Hitachi Bread Machines
In this article we will take a look at some of the more popular Hitachi bread makers that were made in past years. These were very popular with consumers, and are still very well desired on the second hand market. Unfortunately Hitachi no longer make bread makers as part of their product range, so we are left with a few very hardy and durable bread makers. These machines are still very robust and comparable to current models, so we feel that this article might help to provide some info on them. We decided to do this writeup it as there weren’t really many resources available that talked about these great bread machines. Hopefully we can provide a bit of assistance if you are thinking of buying one of these bread makers, or even if you want to find out what all the fuss was about them.
Now when it comes to modern day bread machines, there are hundreds of different ones to pick from. Most of them come with a big variety of options and settings you can choose from, and this can get quite confusing and be rather cumbersome for someone who wants a simple bread maker. Hitachi bread makers were never designed to be ultra high technology machines – they were designed purely with making bread in mind. And for this purpose they do the job very well. I mean at the end of the day, if you only want to make bread then why should you have to pay extra for a machine that also makes jam and pizza dough?
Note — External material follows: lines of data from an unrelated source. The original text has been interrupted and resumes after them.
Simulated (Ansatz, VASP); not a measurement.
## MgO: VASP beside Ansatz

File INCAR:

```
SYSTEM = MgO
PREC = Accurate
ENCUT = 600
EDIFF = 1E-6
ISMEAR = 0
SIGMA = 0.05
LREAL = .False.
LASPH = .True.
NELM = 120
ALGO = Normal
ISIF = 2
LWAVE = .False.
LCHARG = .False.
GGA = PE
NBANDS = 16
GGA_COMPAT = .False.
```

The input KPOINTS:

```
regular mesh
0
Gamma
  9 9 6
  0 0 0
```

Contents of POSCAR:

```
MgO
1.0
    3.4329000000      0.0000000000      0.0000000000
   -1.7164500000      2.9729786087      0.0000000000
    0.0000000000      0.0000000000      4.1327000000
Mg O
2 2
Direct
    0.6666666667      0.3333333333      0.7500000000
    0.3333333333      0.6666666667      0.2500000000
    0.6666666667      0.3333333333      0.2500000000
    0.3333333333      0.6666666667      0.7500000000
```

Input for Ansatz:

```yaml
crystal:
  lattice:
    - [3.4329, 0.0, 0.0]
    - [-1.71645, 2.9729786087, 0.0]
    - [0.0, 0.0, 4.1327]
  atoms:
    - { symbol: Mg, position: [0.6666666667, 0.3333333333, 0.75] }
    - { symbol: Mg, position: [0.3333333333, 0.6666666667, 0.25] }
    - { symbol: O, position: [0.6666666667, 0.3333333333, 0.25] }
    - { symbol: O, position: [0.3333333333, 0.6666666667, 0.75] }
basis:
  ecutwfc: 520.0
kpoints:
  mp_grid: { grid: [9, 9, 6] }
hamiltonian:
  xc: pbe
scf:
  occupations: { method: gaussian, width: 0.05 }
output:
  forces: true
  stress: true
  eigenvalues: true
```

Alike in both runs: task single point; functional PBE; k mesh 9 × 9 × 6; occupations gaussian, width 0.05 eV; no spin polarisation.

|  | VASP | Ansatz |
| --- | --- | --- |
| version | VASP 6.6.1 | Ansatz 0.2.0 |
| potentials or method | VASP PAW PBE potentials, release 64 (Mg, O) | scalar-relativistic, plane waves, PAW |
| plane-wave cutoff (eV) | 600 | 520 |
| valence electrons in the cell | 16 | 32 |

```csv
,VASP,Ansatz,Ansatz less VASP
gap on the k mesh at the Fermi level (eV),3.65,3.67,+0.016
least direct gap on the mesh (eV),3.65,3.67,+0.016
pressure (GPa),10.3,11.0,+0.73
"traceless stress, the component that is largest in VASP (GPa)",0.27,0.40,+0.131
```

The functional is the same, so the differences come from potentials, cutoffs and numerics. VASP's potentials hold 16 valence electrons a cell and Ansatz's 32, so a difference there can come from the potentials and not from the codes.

But lets get back on topic here. The Hitachi range of bread machines were first manufactured in the late 90′s. This continued up until the mid 2000’s when the entire range was discontinued, presumably due to the market being flooded with a variety of cheaper Chinese imports. These imports were an inferior build quality, but offered a cheaper alternative to consumers, which soon drove the Hitachi range of machines into extinction.
A look at the HB-B101 model
One such popular model amongst consumers was the Hitachi HB-B101 bread maker. This was a well known mid range bread cooker, and formed part of Hitachi’s “Automatic Home Bakery” line of products. This particular model allowed you to make three different sizes of loaves, ranging from small (200g) to medium (395g) and large (590g). This is a vertical style bread machine, and was designed for the average American home user. There are four different recipes to choose from with this particular model. The first is the very basic “Bread” recipe, which is designed for the straightforward making of different bread types, including fruit and raisin varieties. There is a built in delay timer in this Hitachi model, which can delay the cooking time up to 13 hours. It is important to note that this timer can only be used when you are using the basic “Bread” recipe setting. Next up we have the “Bread Rapid” setting. As the name implies, this recipe setting will speed things up a bit if you want your freshly cooked bread in a hurry. With this setting activated, the total cooking time is reduced by roughly a third bringing the time to around 2 hours and 45 minutes.
The third recipe option is the “Mix Bread” setting. This option is for the preparation of less common types of bread, such as raisin or nut loaf. The built in mixer will work its magic when this mode is activated, and will mix the bread effectively before it is cooked. Lastly you have the “Dough” setting, which is used to make a variety of doughs. French bread or dinner rolls are the type of dough that this mode is designed to mix, so keep that in mind if you want to make any of these types of bread.
Aside from those four recipe settings is the ability to choose what kind of crust you prefer. There are three options to choose from, which include light, medium and dark. These are fairly self explanatory, so no real need to explain them. The only other option you might use on the control panel is the “Lock” setting. This simple button allows you to lock all the settings in place once you have started cooking, in case any of the buttons accidentally get pressed during the cooking procedure.
Controls and options aside, there is a handy viewing window on top of the machine. This allows you to keep an eye on the bread as it is cooking. There are a couple of accessories included with this bread maker, including a combination measuring spoon and cup, a bread knife and a recipe book. Once the bread is finished cooking, the machine will make a series of audible beeps to let you know the bread is ready. Overall this was a very decent bread maker for the time, and still holds up well today compared to competing products.
An updated version of this particular model was released a few years later, which was know as the Hitachi HB-B201. This model was fairly similar to its predecessor the HB-B101, but it did come with a few minor tweaks and additions. For starters, it came with a “Cycle” button. If for any reason the power got cut when the bread was busy baking, this button allows you to select the current cooking cycle the bread was currently in and resume it. This machine also included two new recipe modes – Rice and Jam. This we believe was to help it compete against all the new kinds of bread makers flooding the market. These modes were a nice little addition, and the jam mode was a somewhat new feature which not many other competing products had at the time. The “Rice” mode was also very simple to use, and the built in water level indicator made it fairly quick and easy to make an accurate quantity of rice. Those two differences aside, the two machines were fairly similar to each other. Both came in a standard glossy finish, which suited most households.
So there you have two of the most popular Hitachi bread machines that were sold. It is a shame Hitachi stopped making them, but they can still be found on the second hand market. These often show up on ebay for a reasonable price, and if you aren’t looking for a space age style bread maker then these will be a good investment. They should still provide you with a good few years of service, so keep this in mind if you are thinking of buying a quality bread maker.